There's a joke I’ve heard a bunch of times, the basics of which go something like this:
A guy stays out too late drinking one night. Staggering home at two in the morning and not wanting to wake up his wife, he goes to sleep on the back porch.
The next morning, his wife comes out and wants to know what happened the night before.
“I had to stay at work and help George,” the guy says. “He had so much extra work -- if someone didn’t help him out I knew he’d be fired. We didn’t finish till two in the morning.”
“That’s funny,” says the wife. “George called last night around nine, looking for you. What do you have to say about where you were now?”
The man thinks for a second, then says: “That’s my story, and I’m sticking to it.”
Stories play a large -- a strangely large -- part in recovery. And it doesn’t require the skills of a trained literary critic to see that the great majority of these stories follow a certain pattern. The Recovery Narrative, as anyone who’s gone to more than one meeting knows, has a certain basic shape, and follows a certain number of basic rules.
The beginning usually focuses on the period of infatuation: the narrator's discovery of alcohol, and its ability to render what previously was an opaque and baffling world suddenly both understandable and even enjoyable.
In Part Two, the problems start showing up. Broken relationships, lost jobs, physical injuries... all of them leading up to a series of bad situations, in the last and greatest of which – the crisis-point of the narrative -- the narrator finds his or her bottom.
Which leads on, inexorably, to Part Three: the journey back. Piece by piece, the narrator describes how he or she has picked up the wreckage of his or her life since then, and ends with a description of wherever he or she is at now.

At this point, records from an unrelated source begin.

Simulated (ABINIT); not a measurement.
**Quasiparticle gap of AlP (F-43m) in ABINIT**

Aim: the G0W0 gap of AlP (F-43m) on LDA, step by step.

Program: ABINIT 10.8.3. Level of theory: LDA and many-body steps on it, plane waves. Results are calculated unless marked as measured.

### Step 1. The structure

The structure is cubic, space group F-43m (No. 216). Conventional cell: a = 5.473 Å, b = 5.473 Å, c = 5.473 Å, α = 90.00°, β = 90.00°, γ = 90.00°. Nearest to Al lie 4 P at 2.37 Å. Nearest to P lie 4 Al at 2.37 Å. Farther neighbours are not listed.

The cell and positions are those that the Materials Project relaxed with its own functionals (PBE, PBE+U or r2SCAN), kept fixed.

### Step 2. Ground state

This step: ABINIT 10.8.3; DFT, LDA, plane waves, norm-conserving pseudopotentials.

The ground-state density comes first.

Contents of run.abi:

Countless wrinkles exist, but in basic outline that is the way the great majority of the recovery stories I've heard have run. If you wanted to draw a diagram of this story, the easiest way to do so would be to draw a simple arc: a parabola dropping down, then coming back up to where it started. A smiley-face without the eyes.
All of which raises, for me at least, a question:
Is this story true?
Not “true” as in “did it really happen?” but “true” in another, larger sense. Does the Recovery Narrative – either mine, or Bill W’s, or that of the thousands of other people who have their own to tell – run the same way, again and again, for a real REASON? Is it more than just some arbitrary tool for ordering the apparent chaos of life?
Recovery stories are really all versions of a larger form of story sometimes called the redemption narrative. In redemption narratives, the narrator begins on what seems to be the right track in life, only to find himself – figuratively or in actual fact – in the woods. Sometimes the narrator gets lost because of something he did wrong. At other times, it seems like the narrator did nothing to incur his fate, but simply ended up there. Some redemption narratives (like some qualifications) are excessively moralistic, others less so. But in all of them, there’s a journey down and out, away from the straight track, through a region of darkness and confusion – and then, following the lowest point in the story, a journey back, toward the light.
Redemption narratives come in all shapes and sizes. But one thing runs through just about all of them. At the conclusion, the narrator is a better person (morally, financially, intellectually, spiritually) than he had been at the start. The journey through the woods was no picnic, but as a result of it, things are better for the narrator than they were before. Even world history itself – as in the Christian story of creation, fall, and redemption – can be read as one giant redemption narrative. In that case too, as bad as things get toward the middle, by the end – to quote the Christian mystic Dame Julian of Norwich – “all manner of thing shall be well.”
One of the first things I learned in the course of the month I spent in rehab some twelve years ago was that my life followed this arc as well. Or at least, it followed the first part. I had, for the past decade or so of my life, been involved in all kinds of things, had had all kinds of experiences, met all kinds of people. But I was also, in the course of this time, on a journey downward. My life, in a fascinatingly chartable way, really had been getting steadily worse. And it had all led here -- to this strange limbo of the lost called rehab – where, our counselors told us, our journey back up was to begin.
At rehab, I realized I had a choice. Finding myself at the bottom portion of the classic recovery redemption narrative, I could either look at my situation as just a bunch of mush – a chaos with no rhyme or reason – or I could look at it as a coherent story. A story I wasn’t reading about, or hearing, but – odd though it was -- actually starring in.
I chose the second option. Life, I think, really does follow patterns. Stories have shapes -- recognizable, repetitive shapes -- because reality does so too. Ever since the first ones were told around Paleolithic campfires, every tribe, every culture, every civilization has had its basic story, its founding narrative. These stories, whether they are “true” factually all the way through – or at all – are true in another way. They are bottomless. No matter how many times you tell them, you can always tell them again.
The basic recovery narrative is one of these stories. Bill’s story, as told in the Big Book, is the original smiley-face narrative, the paradigmatic journey down-and-up through the Inferno of alcohol (and later, by extension into other 12-step groups, other forms of addictive behavior). It’s a narrative that, I realized, one not only hears, but – believe it or not – actually lives oneself.
That, at least, is how I see my story. And like the guy in the joke, I’m sticking to it.